But for business valuation certain “probability hurdles” do not play a major role. What counts is the expected value, as shown in the initial math exercise: Something very big multiplied with a low probability (NOT recognised as a liability!) can have an expected value just as high or even higher than something smaller multiplied with a high probability (this will be recognised as a liability!). But everything which will NOT be shown as a balance sheet liability will usually not find the same analysts’ attention as something that is recorded as a liability. And that is also how things were at PG&E.

If one read the notes of PG&E’s financial statement carefully one could even without the gift of clairvoyance come to the conclusion – as seen from the publication date of the 2017 annual report (February 2018) – that a) in California another new wildfire might soon to be expected, no matter which trigger, and that b) PG&E’s equipment couldn’t be modernized that quickly and therefore that c) PG&E would be at least suspicious for being responsible while at the same time its line of defence against any allegations would be very weak. In short: a noticeable aggravation of the “10 bn USD” problem was certainly not implausible.

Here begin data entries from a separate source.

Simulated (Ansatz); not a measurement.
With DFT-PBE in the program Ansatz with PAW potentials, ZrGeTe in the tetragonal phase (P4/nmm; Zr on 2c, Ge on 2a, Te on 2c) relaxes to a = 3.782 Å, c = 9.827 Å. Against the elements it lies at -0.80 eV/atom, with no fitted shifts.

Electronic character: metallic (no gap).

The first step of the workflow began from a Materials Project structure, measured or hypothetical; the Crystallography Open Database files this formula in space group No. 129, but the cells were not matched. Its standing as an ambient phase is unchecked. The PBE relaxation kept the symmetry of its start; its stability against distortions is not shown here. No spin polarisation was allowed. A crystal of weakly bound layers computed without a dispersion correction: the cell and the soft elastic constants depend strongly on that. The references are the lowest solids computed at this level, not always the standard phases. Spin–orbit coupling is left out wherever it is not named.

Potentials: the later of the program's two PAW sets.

Stock markets, however, took PG&E’s disclosure in the 2017 notes quite relaxed. Of course, it wasn’t totally irrelevant to them. Yet markets didn’t want to quite think about the whole potential extent. When looking at the stock price development of PG&E we can notice that it took until the actual resurgence of the wildfires in November 2018 that investors realized what is really going on.

The PG&E case it is surely a severe one of the financial analysis problem of ‘On’ (meaning: recognition of liabilities at a presumed 100% probability), ‘Twilight’ (meaning: recognition somewhere between 0% and a 100% probability) and ‘Off’ (meaning: no recognition at all, staying off-balance, just as in the PG&E case). But this whole problem basically runs through IFRS- and US-GAAP financial reporting like a red thread.

Looking (in extracts) at the asset-side of IFRS reporting reveals: there is a clear domination of the often difficult to be economically justifiable On/Off principle in most cases. Assets are either recognised at full value or not at all. What is unproblematic for many physical assets like machines or inventories can be a big problem for many intangible values. The classic example is here the expenditures for research and development. The rule is: basic research is not an asset under IFRS – the future transformation into positive cash flows is still too vague in IASB’s opinion. But so called ‘development’ expenditures (i.e. when ‘products’ have reached a certain maturity which makes the future cash flow generation quite probable) are recognised on the balance sheet in full. However, both approaches are not really helpful for business valuation reality. Of course, the probability of turning development-stage expenditures into future cash flows are in fact higher than turning basic research ones. But in economic reality in both cases investors will find themselves in certain probability regions which are in most cases rather far away from 0%, but also far away from 100%. In US-GAAP this problem is even more severe as neither research nor development spending is brought to the balance sheet (all ‘off’)

Moreover, if companies want to recognise tax-loss carry-forwards as an asset in IFRS they need a probability of realisation of +50%. Then they can fully (i.e. at 100% probability) show them on the balance sheet. Beneath this probability level: zero recognition. And here too, the valuation truth is clearly in many cases somewhere between the extremes. Not far back in the past the French utility company Veolia Environment S.A. had such tax-loss carry-forwards amounting to nearly 1 bn Euro on its disposal. Not on the balance sheet because of not meeting the minimum probability criterion. But for business valuation reasons they had quite a value (as the real world development of the corporate performance revealed quite clearly in the following years)!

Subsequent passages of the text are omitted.